Ramen noodles, anyone? For most of us this poster child of nutrition, more specifically lack thereof, sparks memories of university days. For others it’s synonymous with startup lifestyle. What about calorie counting and fad diets? We’ve all heard of them and many of us have tried them.
From complex scientific information that requires a degree in nutrition to blatantly false information, navigating the landscape of dos and don’ts for healthy eating is a rocky ride. Healthy eating apps like Fooducate, Meal Snap, MealGuru, Menu Planner, and The Eatery offer disparate solutions to help people achieve healthier eating habits.
Childhood friends Jonathan Carr-Harris and Nima Gardideh struggled to keep up healthy lifestyles while they studied towards a business degree and a computer science degree, respectively. Taking inspiration from using personalized news websites and Twitter’s curated content relevant to them, Carr-Harris and Gardideh set out to build a go-to source of relevant and actionable information for people who wanted to eat healthier.
While at Extreme Startups, Carr-Harris and Gardideh created Venio, a meal planning app. When Venio first became available on the App Store in late October last year it aimed to inspire healthy eating by personalizing meal plans. This free iPhone app aggregates recipes from food bloggers and automatically creates personalized meal plans around dietary restrictions, daily activities, gender, age, height, and weight. Additionally, the app presents a nutritional breakdowns of each meal and generates grocery lists. The app learns users’ tastes and preferences and takes them into account when suggesting future meals.
The Venio team has gone through a learning curve since launching their app. Venio is currently at over 25,000 users and most of these users are using it for food discovery rather than meal planning. “I talked to a customer recently who told me that her husband is using the app, her daughter is using the app, and she loves a specific blogger. We ask ourselves why is none of it connected and why is there no ecosystem?” said Jonathan Carr-Harris, CEO and co-founder of Venio.

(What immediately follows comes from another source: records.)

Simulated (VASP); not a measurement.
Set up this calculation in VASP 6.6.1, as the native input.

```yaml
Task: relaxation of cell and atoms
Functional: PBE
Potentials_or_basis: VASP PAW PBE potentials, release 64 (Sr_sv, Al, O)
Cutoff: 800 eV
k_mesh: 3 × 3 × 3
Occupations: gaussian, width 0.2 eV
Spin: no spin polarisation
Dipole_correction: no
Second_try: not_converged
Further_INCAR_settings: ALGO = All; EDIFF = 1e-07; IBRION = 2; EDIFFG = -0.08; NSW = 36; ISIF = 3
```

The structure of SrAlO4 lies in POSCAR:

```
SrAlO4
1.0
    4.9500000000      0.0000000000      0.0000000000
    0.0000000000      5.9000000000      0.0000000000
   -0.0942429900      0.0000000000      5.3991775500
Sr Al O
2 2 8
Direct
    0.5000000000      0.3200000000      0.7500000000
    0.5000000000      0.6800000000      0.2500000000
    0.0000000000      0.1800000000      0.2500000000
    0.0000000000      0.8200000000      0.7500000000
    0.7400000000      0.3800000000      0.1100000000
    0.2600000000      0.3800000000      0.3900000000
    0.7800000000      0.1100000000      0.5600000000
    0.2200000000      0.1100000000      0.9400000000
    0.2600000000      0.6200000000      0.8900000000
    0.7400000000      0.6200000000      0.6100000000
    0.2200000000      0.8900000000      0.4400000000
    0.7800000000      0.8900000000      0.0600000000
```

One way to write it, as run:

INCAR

“We’re not attached to what the product is going to become, we’re attached to the problem,” Carr-Harris said. In the new version of Venio that will become available on February 1, food discovery and social features will make up the new focus. Contributing bloggers will have profiles and users will be able to follow their favorite bloggers. The app will prompt new users to pick five meals that they’d like to eat and by tapping on five meals the new users automatically begin to follow the bloggers who contributed the meals.
Eating is a social behaviour and studies show that the eating habits of our families and friends correlate with how healthily we eat. “People who are in groups who eat healthier tend to eat healthier. If we can somehow make a group healthier then we can make an individual healthier,” said Jonathan Carr-Harris, CEO and co-founder of Venio.
Carr-Harris envisions a freemium model as a possible way to monetize Venio. Using the app for food discovery will be free but using the app as a meal planner for vegetarian, gluten-free or diabetic diets will be premium paid features. But for now the focus is on growing the user base.
Following in the footsteps of Dropbox’s marketing-built-into-product approach, Carr-Harris has a few ideas of marketing strategies that can be built into Venio. “We’re considering intrinsic motivations. One idea is a collective where a user invites four friends and sets a certain weight loss goal. If you collectively lose 50 pounds because you contributed to those 50 pounds by inviting four friends onto the platform and motivating them to stay healthy that’s powerful,” Carr-Harris said.
Starting on February 1, new features will be added to Venio on a weekly basis. The general trend is to give users more options to personalize their profiles, select filters for certain food allergies or dietary preferences, follow their favorite food bloggers, and to connect with friends to reach common health goals. Among all this experimentation and fine-tuning, Venio has also been developing the V-score and is gearing up to submit it to peer reviewed journals. Creating a go-to standard for food labels that grocers and restaurants can use is ambitious but Carr-Harris is optimistic about the progress on this front.
“When professionals who have 20 or 30 years of experience in this industry look at the V-score and give us positive feedback it shows us that we’ve created something good. We’re taking the V-score and we’re putting it on every recipe and every ingredient. If you’re signed in with your profile the V-score is further personalized to your dietary preferences and other factors. For example, for pregnant women we can personalize the V-score specifically for their needs. I think that’s powerful because we’re starting to create a system that can cater to individuals. Health is personal and we want to personalize health,” said Carr-Harris.